Some of you that tuned into my webcast (or attended my session) at TechEd might have been surprised when, during the section reviewing the pros and cons of Windows authentication, I stated the following:
“So disadvantages are along the same lines in that you’re now linked to Active Directory, so all the users that are accessing your application have to be in Active Directory or the local user database [Windows SAM]. It’s not as scalable, if you’re writing a big ecommerce application and you’re having thousands of customers and they’re signing themselves up you probably don’t want those folks in your AD, so it wouldn’t work well for that solution.“
The point I was trying to make – and stumbled over – was that for large ecommerce scenarios, the management of hundreds of thousands of user accounts in Active Directory might not scale as well compared to the management of those same users as simple records in a database. I was not saying that AD is not a scalable technology. Quite the contrary – from an architectural standpoint, there are numerous case studies that show how scalable a technology AD is. Specifically, here is a case study of AD being used in an ecommerce extranet type of web application.

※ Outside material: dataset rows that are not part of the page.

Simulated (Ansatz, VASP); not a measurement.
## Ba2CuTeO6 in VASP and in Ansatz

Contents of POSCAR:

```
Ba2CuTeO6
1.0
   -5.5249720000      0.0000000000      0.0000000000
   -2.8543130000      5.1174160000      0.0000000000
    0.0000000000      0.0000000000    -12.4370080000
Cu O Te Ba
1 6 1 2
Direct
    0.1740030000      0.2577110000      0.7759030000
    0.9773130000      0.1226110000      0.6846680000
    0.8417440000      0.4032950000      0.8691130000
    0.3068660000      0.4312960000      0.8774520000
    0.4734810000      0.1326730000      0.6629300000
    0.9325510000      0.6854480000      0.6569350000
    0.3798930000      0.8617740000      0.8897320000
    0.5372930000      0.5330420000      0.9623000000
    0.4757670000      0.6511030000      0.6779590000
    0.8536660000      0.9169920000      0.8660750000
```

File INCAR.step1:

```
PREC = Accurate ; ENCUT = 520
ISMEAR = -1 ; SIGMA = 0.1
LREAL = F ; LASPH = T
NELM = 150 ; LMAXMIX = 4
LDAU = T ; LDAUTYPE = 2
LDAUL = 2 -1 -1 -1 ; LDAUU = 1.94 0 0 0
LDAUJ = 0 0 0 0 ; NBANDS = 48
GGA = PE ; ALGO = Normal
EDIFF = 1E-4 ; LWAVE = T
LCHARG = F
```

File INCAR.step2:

Also, later on in the session I was answering another question talking about using Forms Authentication against accounts stored in AD (good reference on how to do that here). That’s a perfectly valid model as well. The decision as to which user store to use (and therefore, to some degree the authentication mechanism to use) should be based on factors such as manageability, because a solution with accounts as records in a SQL Server table or one with accounts in AD can scale equally well to meet just about any requirements. I misspoke and misrepresented that point in part due to having a compressed time slot – turns out the speaker following me was scheduled to start at exactly my finish time. Such is the risk of live events!